More than 50 years have passed since Martin Luther King Jr. stepped into America’s racial divide of the 1950s and 1960s. Although that divide has eased in some important ways, recent events show that much remains to be done. This month’s observance of Martin Luther King Day, January 19, therefore comes at a key moment. We should take advantage of it by reflecting on why King’s efforts to fight racial injustice bore such good fruit, and what his witness means for the United States today. It’s a moment for those of us who are Christians to reexamine our own lives in light of the Gospel, and to ground ourselves again in the same Word of God that gave Martin Luther King the courage and perseverance to seek healing where sin had wrought racial conflict.
King believed that in matters of race, America ought to be what it claims to be. He took seriously the insistence of the Declaration of Independence “that all men are created equal, that they are endowed by their Creator with certain unalienable Rights” For King, that wasn’t a pious throwaway line used by the Founders to motivate the masses. He instead saw it as a true statement about who we are as children of a loving God, and he rightly demanded America’s fidelity to its own founding. “We have waited for more than 340 years for our constitutional and God given rights,” he remarked in a letter written in a Birmingham jail. Rooted in his own Christian formation, he committed his life to finally winning those rights.
Over the past half century, a wide variety of movements for social justice have borrowed from King’s example, including the annual March for Life. One of the “certain unalienable Rights” listed in the Declaration is indeed the right to life, and for many Americans, it’s richly ironic that we celebrate Martin Luther King Day just three days before the anniversary of the Supreme Court’s disastrous Roe v. Wade decision.
This simply underscores the integrity of King’s witness and its power to appeal across even the sharpest political differences. King chose peaceful resistance and a spirit of charity when confronted with unjust laws that discriminated against a certain class of citizens. That witness endures. In a 1957 sermon, he memorably exhorted his listeners to remember that “[d]arkness cannot drive out darkness: Only light can do that. Hate cannot drive out hate: Only love can do that.” King understood that hatred is cheap and easy, and always destructive. The purest example of real love is, of course, the cross. Treated with violence and contempt, Jesus Christ bore his sufferings out of love for even the worst sinners. In the Gospel, we find the model for all of us as Christians to follow in our lives. Loving resistance towards those who do evil is often the hardest path to take, but in the long run, its power is enormous.
In a secularizing age, people can too easily forget that Martin Luther King’s pursuit of justice for racial minorities was fundamentally Christian. The inspiration for his activism came not from a devotion to any political party or even set of public policy solutions, but rather from his understanding of Christian discipleship. Faced with bitter opposition to his work, King took encouragement from the life of the early Church. In his Birmingham jailhouse letter he wrote how the early Church was “not merely a thermometer that recorded the ideas and principles of popular opinion; [the Church] was a thermostat that transformed the mores of society.” That’s a marvelous image of the kind of transformative witness we’re asked to live as Christians in a mass culture that’s increasingly wearisome and unfriendly.
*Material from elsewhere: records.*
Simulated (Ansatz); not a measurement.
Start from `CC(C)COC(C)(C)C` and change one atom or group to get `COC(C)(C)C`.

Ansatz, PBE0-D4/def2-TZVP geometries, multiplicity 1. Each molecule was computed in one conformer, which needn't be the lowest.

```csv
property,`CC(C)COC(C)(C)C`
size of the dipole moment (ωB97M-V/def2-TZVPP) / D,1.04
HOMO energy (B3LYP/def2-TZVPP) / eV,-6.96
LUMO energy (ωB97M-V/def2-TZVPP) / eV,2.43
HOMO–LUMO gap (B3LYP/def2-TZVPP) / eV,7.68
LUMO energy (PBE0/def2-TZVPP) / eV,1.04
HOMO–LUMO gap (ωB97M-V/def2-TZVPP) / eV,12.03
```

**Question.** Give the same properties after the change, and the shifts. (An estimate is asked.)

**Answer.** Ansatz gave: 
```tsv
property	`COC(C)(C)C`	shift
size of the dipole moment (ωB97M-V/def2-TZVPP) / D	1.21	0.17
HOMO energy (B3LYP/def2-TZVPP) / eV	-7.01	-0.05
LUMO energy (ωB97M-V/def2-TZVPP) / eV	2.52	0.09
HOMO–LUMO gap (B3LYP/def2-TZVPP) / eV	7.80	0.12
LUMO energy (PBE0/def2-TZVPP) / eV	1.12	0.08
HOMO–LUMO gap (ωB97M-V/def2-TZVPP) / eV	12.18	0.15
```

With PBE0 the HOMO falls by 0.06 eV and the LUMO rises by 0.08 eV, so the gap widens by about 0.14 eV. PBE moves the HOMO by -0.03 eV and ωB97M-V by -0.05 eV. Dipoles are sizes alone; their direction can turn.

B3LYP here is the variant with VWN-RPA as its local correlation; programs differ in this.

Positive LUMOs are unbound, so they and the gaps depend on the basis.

Martin Luther King Day is much more than a celebration of King’s great service on behalf of the black community and other ethnic minorities in America. It’s also a celebration of the power of religious faith working through believers who open themselves selflessly to that which God calls them to do in the world – even when it involves suffering, difficulty and sacrifice. That’s a lesson we need to remember, and conform our lives to, again and again.